Note the similarities between lines 17 to 26 of the shift function here and lines 22 to 31 of the main driver code above - they are almost identical! The code is demonstrating memory management here - it iterates through every character in the string to be copied, ensuring that the character does not take up more bytes than it has been allocated until it reaches the null terminator at the end of the string. After this check is completed, a strcpy() call can be seen moving the string to its new home.

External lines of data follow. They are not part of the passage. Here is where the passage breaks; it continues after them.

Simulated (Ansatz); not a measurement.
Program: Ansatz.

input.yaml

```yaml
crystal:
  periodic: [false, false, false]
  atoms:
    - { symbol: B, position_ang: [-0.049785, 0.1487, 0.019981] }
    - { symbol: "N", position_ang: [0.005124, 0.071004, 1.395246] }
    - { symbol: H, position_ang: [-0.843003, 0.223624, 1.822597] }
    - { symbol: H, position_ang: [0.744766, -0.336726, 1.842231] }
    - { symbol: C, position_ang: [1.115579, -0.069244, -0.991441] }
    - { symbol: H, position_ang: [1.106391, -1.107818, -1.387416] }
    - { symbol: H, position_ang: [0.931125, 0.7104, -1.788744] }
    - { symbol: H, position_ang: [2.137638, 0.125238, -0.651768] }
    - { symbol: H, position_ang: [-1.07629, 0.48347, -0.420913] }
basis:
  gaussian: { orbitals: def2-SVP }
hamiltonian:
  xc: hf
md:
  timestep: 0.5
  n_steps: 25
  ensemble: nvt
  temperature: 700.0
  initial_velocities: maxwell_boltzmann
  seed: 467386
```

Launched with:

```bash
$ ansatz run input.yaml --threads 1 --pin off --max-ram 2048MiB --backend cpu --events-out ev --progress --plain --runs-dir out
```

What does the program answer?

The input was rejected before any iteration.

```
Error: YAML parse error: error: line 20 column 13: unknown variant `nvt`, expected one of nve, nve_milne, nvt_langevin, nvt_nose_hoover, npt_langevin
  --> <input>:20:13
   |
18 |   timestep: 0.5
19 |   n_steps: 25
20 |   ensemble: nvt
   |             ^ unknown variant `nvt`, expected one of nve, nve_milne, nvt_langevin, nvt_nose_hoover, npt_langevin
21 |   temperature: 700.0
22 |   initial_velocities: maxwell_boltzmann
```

Interpreted languages abstract away the need for such memory management - our Python solution is a one-liner.

Python Implementation

def shift(in_str: str, offset: int) -> str:
    return in_str[offset:] + in_str[:offset]

Decompiled C

unsigned __int64 __fastcall shift(char *a1, int a2)
{
  unsigned __int64 v2; // rax
  void *v3; // rsp
  char v5[4]; // [rsp+8h] [rbp-60h] BYREF
  int v6; // [rsp+Ch] [rbp-5Ch]
  char *s; // [rsp+10h] [rbp-58h]
  int i; // [rsp+18h] [rbp-50h]
  int v9; // [rsp+1Ch] [rbp-4Ch]
  __int64 v10; // [rsp+20h] [rbp-48h]
  char *dest; // [rsp+28h] [rbp-40h]
  unsigned __int64 v12; // [rsp+30h] [rbp-38h]

  s = a1;
  v6 = a2;
  v12 = __readfsqword(0x28u);
  v9 = strlen(a1);
  v10 = v9 - 1LL;
  v2 = 16 * ((v9 + 15LL) / 0x10uLL);
  while ( v5 != &v5[-(v2 & 0xFFFFFFFFFFFFF000LL)] )
    ;
  v3 = alloca(v2 & 0xFFF);
  if ( (v2 & 0xFFF) != 0 )
    *(_QWORD *)&v5[(v2 & 0xFFF) - 8] = *(_QWORD *)&v5[(v2 & 0xFFF) - 8];
  dest = v5;
  strcpy(v5, s);
  for ( i = 0; i < v9; ++i )
    s[i] = dest[(i + v6) % v9];
  return __readfsqword(0x28u) ^ v12;
}

Sweet Success

We combine our reversed functions, to yield the flag

enc_flag = "azeupqd_ftq_cgqefuaz_omz_ymotuzqe_ftuzwu_bdabaeq_fa_o"
    offsets = generate()

    for i in range(1337):
        enc_flag = shift(rot(enc_flag, -offsets[i]), -offsets[i])
    
    print(enc_flag)